Exceptional about this whisky is the fact that it isn’t finised after the usual maturation on bourbon or sherry casks… no, this one got the full maturation on port bodega butts, where previously port had matured in for a period of at least 20 years. So it’s a port cask matured, no two ways about it! The color is a bit like rosé wine, but a shade darker. This release is from a batch of 10 such port casks, put to sleep in November 2003.
The nose of this Edradour is simply marvelous. Layer after layer after layer something new… Like peeling an onion and finding a new aroma in each layer. Dark berries, redcurrant, gooseberries (a whole jar of berry jam). Creamy coffee liqueur (like Baileys) with quite a bit of spices.
On the palate, it’s nice and crisp with loads of fruit – exotic like strawberry and pineapple – extremely sweet (even more than on the nose) and very clean. But… unfortunately, a little bit winey.
The finish is fantastic : long and fruity. If that’s up your alley, then you’ll surely appreciate this Edradour.
It was neither chill filtered, nor colored and bottled in 2009. So it’s a young whisky. Apparently, there are already 4 releases available with both lovers and haters. Most people seem to agree that the first two releases were the best, so I was lucky, I guess. This version can still be found in some places for around 65 EUR.

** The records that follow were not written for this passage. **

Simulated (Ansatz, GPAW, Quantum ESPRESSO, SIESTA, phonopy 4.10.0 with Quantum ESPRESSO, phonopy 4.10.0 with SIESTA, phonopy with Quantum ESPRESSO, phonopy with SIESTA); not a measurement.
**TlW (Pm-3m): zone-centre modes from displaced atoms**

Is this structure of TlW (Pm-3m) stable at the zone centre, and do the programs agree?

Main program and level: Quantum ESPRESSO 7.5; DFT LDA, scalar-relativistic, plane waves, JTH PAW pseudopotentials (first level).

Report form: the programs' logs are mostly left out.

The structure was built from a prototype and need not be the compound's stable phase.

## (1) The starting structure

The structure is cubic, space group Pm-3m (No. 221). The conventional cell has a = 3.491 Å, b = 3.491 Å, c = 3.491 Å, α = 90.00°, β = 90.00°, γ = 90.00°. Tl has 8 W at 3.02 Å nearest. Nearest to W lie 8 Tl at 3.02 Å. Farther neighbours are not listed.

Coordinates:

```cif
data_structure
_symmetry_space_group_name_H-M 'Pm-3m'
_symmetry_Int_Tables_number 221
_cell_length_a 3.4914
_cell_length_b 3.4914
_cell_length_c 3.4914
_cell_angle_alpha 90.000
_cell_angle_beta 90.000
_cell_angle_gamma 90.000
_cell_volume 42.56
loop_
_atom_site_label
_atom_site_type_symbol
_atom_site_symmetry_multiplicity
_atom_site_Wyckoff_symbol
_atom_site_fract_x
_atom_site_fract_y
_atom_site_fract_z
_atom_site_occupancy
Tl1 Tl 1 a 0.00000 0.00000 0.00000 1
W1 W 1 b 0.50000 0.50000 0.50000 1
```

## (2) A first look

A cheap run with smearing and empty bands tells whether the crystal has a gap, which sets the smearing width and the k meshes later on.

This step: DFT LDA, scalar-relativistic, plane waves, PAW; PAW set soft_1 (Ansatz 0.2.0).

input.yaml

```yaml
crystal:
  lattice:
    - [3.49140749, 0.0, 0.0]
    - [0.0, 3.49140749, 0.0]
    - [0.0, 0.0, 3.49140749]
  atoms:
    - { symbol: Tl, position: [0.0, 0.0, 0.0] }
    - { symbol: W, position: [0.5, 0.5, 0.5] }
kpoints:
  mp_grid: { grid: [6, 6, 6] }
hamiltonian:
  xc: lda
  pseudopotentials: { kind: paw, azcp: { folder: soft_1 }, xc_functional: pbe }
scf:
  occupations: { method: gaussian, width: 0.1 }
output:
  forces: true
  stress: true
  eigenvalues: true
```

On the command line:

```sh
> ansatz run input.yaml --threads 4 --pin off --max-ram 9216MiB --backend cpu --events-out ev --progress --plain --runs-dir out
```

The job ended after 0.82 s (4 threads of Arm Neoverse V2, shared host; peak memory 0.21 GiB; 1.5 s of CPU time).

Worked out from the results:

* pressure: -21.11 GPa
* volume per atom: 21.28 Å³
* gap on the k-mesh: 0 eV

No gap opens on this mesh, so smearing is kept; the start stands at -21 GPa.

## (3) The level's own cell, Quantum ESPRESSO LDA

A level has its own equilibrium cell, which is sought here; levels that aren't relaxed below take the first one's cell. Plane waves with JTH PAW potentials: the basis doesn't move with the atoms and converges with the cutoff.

@markjedi1, do you think this expression would have benefitted from another few years in the same (or another) cask before bottling? Young whiskies aren't always bad whiskies, as you know...
@dbk, that's hard to say, but I don't think so. It's already a bit vineous and I think it would only get over-winey if it were to mature further. And I agree that young whiskies aren't always bad. I've had many young whiskies that can easily compete with some oldies.